In short, not an ideal solution.

Nanotubes and Ultra-Capacitors

One of the most impressive ideas to replace batteries came out of the big brains in the Massachusetts’s Institute of Technology (MIT) in the United States. They proposed the idea of Capacitors, which store energy as an electrical field, rather than in the chemical form used by standard and rechargeable batteries. This field doesn’t require the conversion of batteries from chemical to electrical power, meaning they can discharge at a greatly accelerated rate. This means they have a much higher potential for power output than a battery. The removal of conversion also makes them more efficient.

The initial problem the fine minds at MIT ran into was that while the power output of the Ultra-Capacitor was bigger and faster than a battery in order to store the power capacitors needed to be significantly larger than batteries.
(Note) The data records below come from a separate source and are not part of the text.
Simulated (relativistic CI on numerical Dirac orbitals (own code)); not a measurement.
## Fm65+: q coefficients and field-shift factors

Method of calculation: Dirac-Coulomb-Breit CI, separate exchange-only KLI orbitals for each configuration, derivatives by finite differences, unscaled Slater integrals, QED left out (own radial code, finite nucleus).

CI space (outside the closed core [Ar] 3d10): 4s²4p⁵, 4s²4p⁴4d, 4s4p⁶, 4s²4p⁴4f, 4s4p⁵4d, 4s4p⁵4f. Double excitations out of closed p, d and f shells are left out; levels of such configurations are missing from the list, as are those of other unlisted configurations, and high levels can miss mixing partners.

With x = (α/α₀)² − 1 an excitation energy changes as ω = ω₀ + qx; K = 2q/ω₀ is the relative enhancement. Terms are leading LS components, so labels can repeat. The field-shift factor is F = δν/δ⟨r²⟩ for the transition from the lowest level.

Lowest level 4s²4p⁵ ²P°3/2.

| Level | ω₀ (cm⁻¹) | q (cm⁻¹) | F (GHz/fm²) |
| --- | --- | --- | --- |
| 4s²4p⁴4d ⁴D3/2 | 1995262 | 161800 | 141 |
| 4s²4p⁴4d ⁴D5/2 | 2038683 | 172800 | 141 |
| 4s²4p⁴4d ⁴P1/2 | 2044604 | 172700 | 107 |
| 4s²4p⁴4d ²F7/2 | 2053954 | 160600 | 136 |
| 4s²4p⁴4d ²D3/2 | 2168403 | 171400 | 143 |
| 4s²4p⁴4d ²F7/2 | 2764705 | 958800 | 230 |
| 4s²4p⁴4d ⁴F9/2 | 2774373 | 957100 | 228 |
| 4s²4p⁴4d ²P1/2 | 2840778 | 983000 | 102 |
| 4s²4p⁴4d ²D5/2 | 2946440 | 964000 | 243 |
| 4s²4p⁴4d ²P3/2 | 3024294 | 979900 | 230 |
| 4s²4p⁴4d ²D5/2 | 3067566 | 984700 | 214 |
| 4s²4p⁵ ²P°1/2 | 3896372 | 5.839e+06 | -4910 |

To combat this, experiments have been underway to use nanotubes, which are micro-thin strands of carbon that can hold a charge far more effectively when used in conjunction with the Ultra-Capacitor. These would be comparably sized to current batteries with coils of nanotubes holding the charge for the Ultra-Capacitor to be released on demand.

The benefits would be a lifespan of approximately ten years, highly efficient recharging and discharging rates meaning more power could be absorbed quickly into the capacitor, reducing charging times, and more efficient discharged which means more power. The capacitors would also not suffer from the dangers of shock, heat, and cold, and could be recharged more times than even the highest quality battery.

The problem is the cost of the capacitors is many times that of a battery. Could it revolutionize the power of the mobile world? Without a doubt. But that would come at a high price due to the intensive process to create these items. For the cost of a single capacitor, you would be able to buy not only several rechargeable batteries, but also a brand new charger and probably a Russian bride.

For now the only way to help the planet and save money when it comes to powering your mobile devices is to use a high quality rechargeable battery. The good intentions of humankind have gone far beyond the technology available to realize dreams of inexpensive power that can be taken anywhere. Like cold fusion and water powered engines, it may be many years before a viable source of power will dethrone the rechargeable battery.